Trail-blazing environmental project on former ICI lime beds set to get under way before the summer

PLANS to restore a blot on the Cheshire landscape by extracting and recycling hundreds of thousands of tonnes of former industrial waste are due to start before the summer, according to the company delivering the transformational project.

Cheshire Land Ltd’s proposal to remediate a series of former ICI lime beds at Lostock Gralam, near Northwich, received planning permission from Cheshire West in 2020. The trail-blazing project will remove black ash and lime from the site to provide source materials for the construction industry.

Cheshire Land’s planning director, Richard Gee, explained: ‘This is an entirely new approach to dealing with this kind of waste material that recognizes that what was once regarded as waste, now has a resource value and can be recycled with a very substantial carbon saving.

‘Cheshire West Council rightly required us to fulfil a large number of pre-commencement planning conditions to satisfy them and The Environment Agency about every aspect of the process and all the potential impacts.

‘We have been working closely with both parties, and happily, we are very nearly at the end of that process and will be submitting the final pieces of information in the very near future.’

The project envisages removing the black ash residue that came from the ICI plant’s former coal-fired power station and was used to create the bunds for the lime beds, as well as the lime itself. Black ash is used in the manufacture of clinker blocks for the building industry, whilst the lime is the core component in the manufacture of cement.

Dafydd Rees from DB Remediation, who are Cheshire Land’s main contractor and strategic partners on the project, said: ‘This is not only about clearing an environmental blot on the landscape, but also about removing and reusing hundreds of thousands of tonnes of material and embedded carbon. Mining, transporting, and processing material from scratch would generate very significant amounts of CO2, which we will be saving.

‘Furthermore, the second phase of the process, which will involve treating the lime, will embrace pioneering carbon capture technology to realize an even more substantial CO2 saving. This has got to be one of the most sustainable and green planning projects currently being delivered in Cheshire.’

The current planning permission focuses on the extraction and removal of black ash, which Cheshire Land now believe will commence early in the summer, subject to the final sign-off and approval by the Council and Environment Agency.

Richard Gee added: ‘We are also well advanced with the planning application for phase 2 of the project, which will be the extraction and processing of the lime.
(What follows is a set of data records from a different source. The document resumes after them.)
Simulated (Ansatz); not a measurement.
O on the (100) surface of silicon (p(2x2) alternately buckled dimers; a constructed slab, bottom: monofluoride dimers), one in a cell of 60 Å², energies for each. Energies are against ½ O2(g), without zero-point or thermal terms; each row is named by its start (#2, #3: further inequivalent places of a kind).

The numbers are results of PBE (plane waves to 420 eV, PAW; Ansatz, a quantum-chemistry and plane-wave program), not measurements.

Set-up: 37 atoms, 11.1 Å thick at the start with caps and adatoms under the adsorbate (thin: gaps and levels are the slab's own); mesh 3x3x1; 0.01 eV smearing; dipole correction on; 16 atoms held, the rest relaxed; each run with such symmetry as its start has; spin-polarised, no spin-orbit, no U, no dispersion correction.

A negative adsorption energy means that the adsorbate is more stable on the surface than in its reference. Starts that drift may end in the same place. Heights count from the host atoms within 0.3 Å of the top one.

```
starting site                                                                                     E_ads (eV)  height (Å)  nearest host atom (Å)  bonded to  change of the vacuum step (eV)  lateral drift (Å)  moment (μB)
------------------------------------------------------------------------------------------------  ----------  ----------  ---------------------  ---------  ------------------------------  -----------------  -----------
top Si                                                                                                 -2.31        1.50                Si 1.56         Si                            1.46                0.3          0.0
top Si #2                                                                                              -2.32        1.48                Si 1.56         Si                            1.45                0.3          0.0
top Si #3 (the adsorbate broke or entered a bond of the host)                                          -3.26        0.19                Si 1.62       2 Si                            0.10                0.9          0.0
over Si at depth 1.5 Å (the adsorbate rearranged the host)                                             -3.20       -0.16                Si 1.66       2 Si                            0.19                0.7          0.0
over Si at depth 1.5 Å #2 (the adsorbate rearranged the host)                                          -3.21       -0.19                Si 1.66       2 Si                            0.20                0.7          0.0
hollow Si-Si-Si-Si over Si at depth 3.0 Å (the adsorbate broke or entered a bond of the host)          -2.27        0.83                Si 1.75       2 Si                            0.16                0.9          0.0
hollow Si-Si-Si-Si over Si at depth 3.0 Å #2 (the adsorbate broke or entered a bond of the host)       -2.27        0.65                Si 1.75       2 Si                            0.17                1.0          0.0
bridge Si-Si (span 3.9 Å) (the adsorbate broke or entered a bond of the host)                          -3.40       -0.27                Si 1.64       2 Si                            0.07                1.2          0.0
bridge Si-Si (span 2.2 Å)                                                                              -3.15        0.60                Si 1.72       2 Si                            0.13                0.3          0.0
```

‘The plans will include our vision for the future of the site on completion, which include the creation of new wetland habitats, an enriched ecology, and open parkland for public enjoyment. We will be consulting local stakeholders on those plans in the next few months.’

Although plans to date have focused on the 53 acres of land within the ownership of Cheshire Land, the company are hoping to extend the project to complete the remediation of the neighbouring 112 acres owned by Tata.

Cheshire Land managing director John Wood said: ‘We have been in close dialogue with Tata, and they are keen in principle to extend the project to complete the remediation and transformation of the whole area.

‘The key thing for us is to get started on site and begin to deal with the legacy of Northwich’s industrial past. It’s an exciting project and we’re delighted that we will soon be on site delivering it.’